That said, we should make it clear that our goal in publishing these pieces in Ethnic and Racial Studies was to make the case that the study of music has much to contribute to our understanding of race and ethnicity as lived experiences in today’s diverse cities. As such our primary imagined audience was always scholars of race, ethnicity and migration. We hope that our efforts will be of interest to musicologists and specialists in the sociology of music as well. Yet we recognize that they may find our arguments for the relevance of music less surprising and perhaps even naïve. We chose from the outset of the project not to focus on one particular musical style or genre. It is rather our hope that in looking at widely different musical genres and settings we can give readers a general sense of the various social and political roles music plays in diverse societies.

The issue focuses on three domains, which taken together constitute the framework of the research: local arts and culture, social relations, and local politics.
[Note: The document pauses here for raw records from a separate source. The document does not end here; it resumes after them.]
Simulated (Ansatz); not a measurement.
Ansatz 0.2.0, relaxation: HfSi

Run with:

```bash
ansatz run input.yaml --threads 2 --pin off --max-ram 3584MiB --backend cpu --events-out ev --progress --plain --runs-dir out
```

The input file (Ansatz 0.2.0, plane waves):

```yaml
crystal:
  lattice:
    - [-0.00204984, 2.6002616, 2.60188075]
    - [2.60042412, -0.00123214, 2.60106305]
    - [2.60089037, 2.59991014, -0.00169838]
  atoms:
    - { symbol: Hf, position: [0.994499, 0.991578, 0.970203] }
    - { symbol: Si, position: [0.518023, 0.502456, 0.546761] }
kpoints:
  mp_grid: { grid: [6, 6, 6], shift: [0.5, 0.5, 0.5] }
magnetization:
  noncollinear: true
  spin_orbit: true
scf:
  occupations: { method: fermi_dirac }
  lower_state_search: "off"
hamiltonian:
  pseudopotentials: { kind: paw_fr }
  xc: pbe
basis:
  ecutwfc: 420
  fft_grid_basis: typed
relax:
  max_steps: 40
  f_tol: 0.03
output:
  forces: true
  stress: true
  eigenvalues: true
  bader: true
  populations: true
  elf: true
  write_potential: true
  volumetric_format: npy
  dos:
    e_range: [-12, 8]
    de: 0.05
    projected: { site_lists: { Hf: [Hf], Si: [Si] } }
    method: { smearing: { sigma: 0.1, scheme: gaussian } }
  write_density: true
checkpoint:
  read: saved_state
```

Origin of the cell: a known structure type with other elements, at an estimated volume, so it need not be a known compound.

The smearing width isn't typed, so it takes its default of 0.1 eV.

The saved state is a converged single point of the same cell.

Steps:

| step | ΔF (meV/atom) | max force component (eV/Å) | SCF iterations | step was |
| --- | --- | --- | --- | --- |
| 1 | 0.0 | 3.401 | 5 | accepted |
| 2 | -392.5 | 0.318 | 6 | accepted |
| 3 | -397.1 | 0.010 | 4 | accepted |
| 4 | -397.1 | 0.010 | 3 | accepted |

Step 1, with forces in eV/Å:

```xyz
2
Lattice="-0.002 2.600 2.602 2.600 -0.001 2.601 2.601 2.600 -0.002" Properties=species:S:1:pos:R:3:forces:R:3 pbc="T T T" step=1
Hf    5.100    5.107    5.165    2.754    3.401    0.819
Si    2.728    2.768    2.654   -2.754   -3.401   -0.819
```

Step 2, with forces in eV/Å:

At the cultural level, one aim is to examine how musical productions by immigrant, diasporic and ethno-racial minorities change the local artistic scene, for the migrants and their children, but also for the natives as well. It explores how migrants and ethnic minorities’ music change and enrich local cultures (particularly youth cultures) through processes such as “cultural métissage,” fusion and invention.

This takes place in a variety of ways. As Mazzola notes, music may be a venue in which local identity (“Neapolitan”) can unearth connections between the city and its newcomers (“Mediterranean”) as opposed to ones (such as the nationalist versions of “Italian-ness”) that excludes them. Kasinitz suggests that a musical form that is closely associated with the receiving society and the identity of a particular city (the Broadway musical) can also be a venue for newcomers – in this case mostly the children of immigrants – to reimagine what it means to be “American” or a “New Yorker.” Music is thus a space in which the “mainstream” can be remade (see Alba and Nee Citation2003). Martiniello shows how multi-ethnic working class young and not so young people in Liege look to Hip Hop culture as a venue for expressing an identity that is neither “Belgian” nor rooted in their parents’ homelands, but rather that expresses attachments to their city and neighbourhoods. Viladrich shows how the Argentinian diasporic musicians have contributed to make of New York one of the major global hub for tango, thus enlarging the already wide musical landscape of the city.

At the social level, musical expressions can help to build bridges and facilitate the encounters (Vertovec Citation2007) between different origin populations who find themselves sharing the same city or the same neighbourhood. In other words, popular music can become a means of communication and dialogue between different groups to build some form of shared local citizenship. It is an arena in which diversity is experienced in everyday life and “the other” is encountered, often in a positive context. In various ways, musicians of immigrant backgrounds enrich established local identities as shown by the articles on New York and on Liège. But they can also challenge the traditional lines of division between local groups in the case of Montréal where White shows how rappers use a specific linguistic mix in order to refuse the traditional dichotomy between francophone and anglophone Montrealers. Here hip hop artists come into conflict with guardians of ethnic purity as they embrace the dreaded “Franglais.” As such they point out the sharp ethnic but also generational contrast between the world view of the veterans of the struggles for a distinct Quebec national identity and the ethnically diverse youth culture of the Montreal’s streets.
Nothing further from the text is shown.